Sit Tight: You Wouldn’t Want to Miss Anything
It’s the third period and the game is scoreless. The refreshments you’ve had during the previous periods are starting to have an effect on you; the nachos with the nuclear orange “cheese” are beginning to look appealing. You think to yourself, what are odds that the Canucks can manage to string together enough consecutive passes to threaten a chance on net. Low, you decide. In an impulsive moment, the decision is made and you’re in the concourse before you know it, eagerly scanning for the nearest cheese fountain. Suddenly, the unmistakable sound of the home fans cheering washes over you. Your eyes find a screen just in time to catch the Canucks celebrating behind the opposing next. You’ve missed it – the only goal of the game and all because you decided to leave your seat. We’ve all been there.
As an investor, being in your “seat” is critical to ensure that you are there for when your team – in this case, a globally diversified portfolio – does score. It seems like a simple formula for success: don’t move = don’t miss the action. Easy, right? While it certainly seems straightforward, we recognize that it isn’t always an easy task; drinks get low, cravings for salty foods increase, and at times, nature calls. In the case of an investor, stock markets get volatile, portfolio values drop, and emotions begin to takeover. What if we just go to cash and wait for the “dip” to get back in? What if I leave my seat for just a minute?
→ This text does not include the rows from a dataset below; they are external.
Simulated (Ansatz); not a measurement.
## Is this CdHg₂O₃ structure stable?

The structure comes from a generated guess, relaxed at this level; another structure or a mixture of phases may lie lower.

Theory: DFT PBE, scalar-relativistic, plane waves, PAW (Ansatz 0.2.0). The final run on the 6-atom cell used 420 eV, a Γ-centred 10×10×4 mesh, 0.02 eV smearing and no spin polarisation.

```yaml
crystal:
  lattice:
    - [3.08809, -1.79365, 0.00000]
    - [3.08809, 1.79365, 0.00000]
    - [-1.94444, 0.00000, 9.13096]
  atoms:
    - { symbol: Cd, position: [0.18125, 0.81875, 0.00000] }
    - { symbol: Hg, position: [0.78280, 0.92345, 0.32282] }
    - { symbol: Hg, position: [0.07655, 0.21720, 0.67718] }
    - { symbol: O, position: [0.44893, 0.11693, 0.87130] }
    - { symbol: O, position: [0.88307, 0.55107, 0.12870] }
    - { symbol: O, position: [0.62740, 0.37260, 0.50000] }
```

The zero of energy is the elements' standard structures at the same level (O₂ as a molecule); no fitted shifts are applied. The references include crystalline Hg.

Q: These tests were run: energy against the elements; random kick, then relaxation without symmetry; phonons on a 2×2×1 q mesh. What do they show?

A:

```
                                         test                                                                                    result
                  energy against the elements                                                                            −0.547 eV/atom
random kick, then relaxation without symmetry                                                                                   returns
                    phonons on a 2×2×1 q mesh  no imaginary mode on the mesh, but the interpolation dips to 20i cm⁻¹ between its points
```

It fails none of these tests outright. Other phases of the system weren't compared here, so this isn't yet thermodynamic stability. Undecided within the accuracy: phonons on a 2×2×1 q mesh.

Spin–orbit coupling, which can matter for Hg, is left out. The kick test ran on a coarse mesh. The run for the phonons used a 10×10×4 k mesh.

Impact of Missing Top 10 Daily Returns for S&P/TSX Composite Total Return on Annualized Return
Jan 1, 2000 – April 30, 2020
As is illustrated above, the S&P/TSX Composite has delivered large returns suddenly and without notice. February 20th through March 23rd, the S&P/TSX was down over 37%. Who would have thought on the 24th the market would return nearly 12%? If you had decided that it was time to leave your seat, you would have missed out on the largest single day return in 20 years.
Is there ever a time when you can leave your seat during play? Given that we don’t believe anyone can consistently predict in which period the Canucks will score their goals, nor do we feel anyone has the ability to consistently sell at market highs and buy at market lows, there is a risk that you miss the big moment by getting up. Despite this unknowability, it doesn’t stop sports analyst and active money managers alike from making their predictions and guess what? Each market decline and each game, a small percentage of them will guess right, but even a broken clock is right twice a day.
So if you decide to tune out these self-titled experts, what can you do to ensure you don’t miss out on the positive returns and memorable goals? Use the intermissions and calmer periods in the stock markets to top up your drinks, get your snacks and remind yourself of what it means to be a disciplined, long-term investor following an evidence-based approach. You sit tight during the times of negative returns and constant turnovers, knowing that at some point, momentum will shift, and both your portfolio and one of the rising stars will get their chance to do what they do best: score.